Using Apache Hive

Apache Hive is a data warehouse system built on top of Apache Hadoop and facilitates reading, writing, and managing large datasets residing in distributed storage using SQL.

Performance Tuning

This is a general guideline when running queries against smaller datasets. The FetchTask feature provides the following benefits in the mentioned scenario/usecases.

When working with smaller datasets, you benefit from the FetchTask feature in specific scenarios or use cases when executing queries. The feature can be controlled using the "hive.fetch.task.conversion" parameter, which is set to "more" by default. FetchTask is an efficient task that directly accesses the file to provide results, without starting a MapReduce job for the incoming query. The feature is applied when selecting specific columns with a limit, subject to additional requirements such as a single data source (one table or partition), no subquery, no aggregation or distinct, and not applying to views or joins. Therefore, running queries such as "select col1 as alias1, col2 from table where partitionkey='somePartitionValue'", "select id from t limit 1;", or "select col1 as alias1, col2 from table where partitionkey='somePartitionValue'", FetchTask is leveraged. However, if you set "hive.fetch.task.conversion" to minimal, FetchTask will be applied when executing "select *" with a limit.

When dealing with larger datasets and enabling FetchTask, tune the server and client heap size based on the dataset size when firing select queries from BI tools, Beeline, Hue, and so on. Alternatively, to eliminate memory bottlenecks from the HiveServer, set "hive.fetch.task.conversion" to None to disable the FetchTask feature and run MapReduce jobs.

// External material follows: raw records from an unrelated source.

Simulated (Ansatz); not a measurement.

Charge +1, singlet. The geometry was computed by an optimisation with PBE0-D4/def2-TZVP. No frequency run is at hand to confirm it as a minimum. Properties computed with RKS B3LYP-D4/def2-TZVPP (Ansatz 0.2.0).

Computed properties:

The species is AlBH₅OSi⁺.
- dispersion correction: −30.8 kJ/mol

Hive Delete Table Query Failure

The Hive delete table query fails with error DELETE from table1.

DELETE from table1;

FAILED: SemanticException [Error 10294]: Attempt to do update or delete using transaction manager that does not support these operations.

Delete support isn't available for non-transactional or non-acid tables in Hive. To delete a table, you must create a transactional table.

Example:

CREATE TABLE emp12(id int,age int)TBLPROPERTIES ('transactional'='true');